That’s Noah or NOAA? The National Weather service has a feature specifically to address the particular issues related to weather and ground or oceanic waters, called The National Oceanic Atmospheric Administration. This group keeps an eye on waters on the ground that may threaten the public. http://www.noaawatch.gov/floods.php has a listing of current at risk areas, and it looks a good bit like the Doppler map does for storms.
The two versions of flooding that most likely effect Oklahoman http://www.noaawatch.gov/themes/flooding.php
Flash floods: Flash floods are typically caused by short, intense rainfall over areas as small as a city to larger than a state. Flash flooding risks can occur well away from rivers and streams. Water pools in low spots such as underpasses and basements because rain falls faster than the ground can absorb it. Year in and year out, flash floods take more lives than any other type of flooding – most flood fatalities involve motorists. The cumulative effect of widespread, prolonged flash flooding can lead to flooding of smaller streams and, if enough rain falls, major river systems.
Riverine flooding: When runoff from widespread rain events flows into rivers and streams faster than the water moves downstream, excess water causes flooding along these waterways. Once a river reaches flood stage, flood severity categories are used by the NWS to communicate the expected flood impact.
People who live near coastal areas are more likely to have specific mass community plans to deal with a flood. http://www.floodsmart.gov/toolkits/spanish/downloads/english/flood-prepa… FEMA suggests that things like buying flood insurance for property and personal items is a great start. The pamphlet identifies some other steps to take.

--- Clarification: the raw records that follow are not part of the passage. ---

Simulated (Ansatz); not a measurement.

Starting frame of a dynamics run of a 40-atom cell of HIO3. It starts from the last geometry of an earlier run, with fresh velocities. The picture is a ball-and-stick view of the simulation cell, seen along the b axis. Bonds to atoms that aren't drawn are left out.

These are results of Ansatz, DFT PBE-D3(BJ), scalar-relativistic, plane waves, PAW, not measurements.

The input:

Here is a family handout for flood education. http://www.nws.noaa.gov/om/brochures/owlie/Owlie-floods.pdf
Probably the most common advice is to a) watch the weather reports for flash flooding conditions this would include brief heavy rains. b) do not drive into standing or moving water c) learn which streets might be inclined to flood in your area, and avoid using those streets when there is a possibility of slow or poor drainage d) develop a safety plan or move yourself/family from a low lying area if you have experienced flooding in the past and flood conditions are announced.
Many people consider Oklahoma tornadoes to be a big problem, but the presence and frequency of flooding is actually greater than most think. Be alert, drive safe, keep tuned to local weather.